Another busway corridor

The Jakarta Post

The Jakarta administration's decision to set up another busway corridor, from Pulo Gadung in East Jakarta to Kalideres in West Jakarta via Monas in Central Jakarta, has drawn various reactions.

Some people are of the view that the plan to construct the new busway route deserves support. Others, however, say that the problems with the existing route from Blok M to Kota should be dealt with first before expanding the system.

Those who support the idea -- the city officials among them -- believe that the busway system will help ease the traffic along those routes. The system is faster than any other means of public transport available at present, so the city needs more busway corridors, especially for routes that are severely congested, so they argue.

On the other hand, those who do not agree with the expansion of the system argue that the problems brought about by the existing busway infrastructure have yet to be dealt with properly.

The routes to and from Pulo Gadung and Kalideres are congested each day, and -- considering the Blok M - Kota experience -- the skeptics fear that the new busway corridor will cause new problems.

According to Bambang Susanto, the secretary-general of the Sustainable Transport Action Network for Asia-Pacific, there are several problems relating to safety and security, reliability and affordability of the transJakarta bus system that need to be assessed before more are built.

Security and punctuality are the most important factors that can persuade people to keep commuting on the new buses.

It is interesting to recall Governor Sutiyoso's remark that the busway would not solve the city's chaotic traffic jams. The governor has also said that the busway system would put the administration's reputation at stake.

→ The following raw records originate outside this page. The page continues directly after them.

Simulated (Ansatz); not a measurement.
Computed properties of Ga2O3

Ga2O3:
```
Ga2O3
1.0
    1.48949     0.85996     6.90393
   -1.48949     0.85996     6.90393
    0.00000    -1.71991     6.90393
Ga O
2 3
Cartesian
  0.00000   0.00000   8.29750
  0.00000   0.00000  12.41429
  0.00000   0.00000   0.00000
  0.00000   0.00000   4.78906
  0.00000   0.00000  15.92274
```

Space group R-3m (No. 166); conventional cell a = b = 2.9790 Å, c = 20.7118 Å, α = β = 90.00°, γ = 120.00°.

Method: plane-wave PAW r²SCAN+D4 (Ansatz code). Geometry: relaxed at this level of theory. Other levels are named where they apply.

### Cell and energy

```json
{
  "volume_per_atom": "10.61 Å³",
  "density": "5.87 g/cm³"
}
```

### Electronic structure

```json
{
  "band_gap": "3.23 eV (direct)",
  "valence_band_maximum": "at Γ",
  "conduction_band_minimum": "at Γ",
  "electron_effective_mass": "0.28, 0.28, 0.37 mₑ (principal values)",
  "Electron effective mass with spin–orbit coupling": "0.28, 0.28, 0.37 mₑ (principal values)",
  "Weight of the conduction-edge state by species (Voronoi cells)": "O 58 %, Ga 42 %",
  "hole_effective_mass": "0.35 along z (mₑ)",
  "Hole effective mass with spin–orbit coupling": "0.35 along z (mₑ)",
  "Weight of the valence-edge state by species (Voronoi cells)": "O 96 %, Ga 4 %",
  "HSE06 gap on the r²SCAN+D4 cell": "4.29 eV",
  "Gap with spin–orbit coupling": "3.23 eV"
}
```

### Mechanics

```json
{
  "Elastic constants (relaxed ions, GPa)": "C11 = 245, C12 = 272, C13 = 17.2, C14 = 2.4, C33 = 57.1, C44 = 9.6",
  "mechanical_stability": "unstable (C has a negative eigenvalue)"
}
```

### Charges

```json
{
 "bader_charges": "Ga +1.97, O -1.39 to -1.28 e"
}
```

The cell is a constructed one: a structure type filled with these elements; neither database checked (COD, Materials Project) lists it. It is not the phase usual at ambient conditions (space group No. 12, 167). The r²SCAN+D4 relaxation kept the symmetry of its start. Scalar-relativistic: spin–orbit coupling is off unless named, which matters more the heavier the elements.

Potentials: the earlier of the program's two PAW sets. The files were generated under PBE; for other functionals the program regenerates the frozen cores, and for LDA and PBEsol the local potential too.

But those among us who have lived in Jakarta since the 1970s will readily acknowledge that traffic was already chaotic even then. However, things have grown worse over the past couple of decades, in step with the rapidly increasing number of vehicles, a fact that neither the central government nor the Jakarta provincial administration seem to be able to contain.

The increases in population, which have led to the decrease of space available for the building of new roads, is another serious problem. Unfortunately, law enforcement has been very weak.

The phenomenal increase in the number of private cars in recent years could be seen as an accomplishment by the car retailers in their bid to fulfill the people's demand for independent and safe transportation. Prestige is another reason people prefer private cars.

Sutiyoso has acknowledged that the increased use of private cars is a reflection of the public's pressing need for a public transportation network that meets the minimal standards of cleanliness, comfort and safety.

In the meantime, while waiting for the most appropriate mode of public transportation to be put in place for the capital city's more than nine million people, the busway system can be considered a breakthrough.

Everybody agrees that Jakarta desperately needs a mass rapid transit system. Unfortunately, nobody seems to be able to determine what kind of system would be the most appropriate for Jakarta.

The city administration is facing many constraints, especially those of a financial or socio-cultural nature, and it does not have the money to do what needs to be done. Besides, it is not easy to find space for the construction of infrastructure such as is needed for a subway or an overhead monorail system.

But whatever people may say, it seems that the city administration is determined that the 33 kilometers of new busway corridors must begin construction next month and become operational by April 2005.

The expansion of the busway system reflects the administration's serious efforts to solve one aspect of Jakarta's traffic problems, but its record of tackling the core problems remains poor.

At least Rp 600 billion (about US$67.4 million) is needed for the new busway corridor project. That amount includes the purchase of 187 buses.

As it is a giant project involving a huge amount of money, transparence in the drawing up of business plans that involve the private sector is a must. To eliminate or, at the every least, reduce the possibility of malfeasance, open and fair bidding for the project is imperative.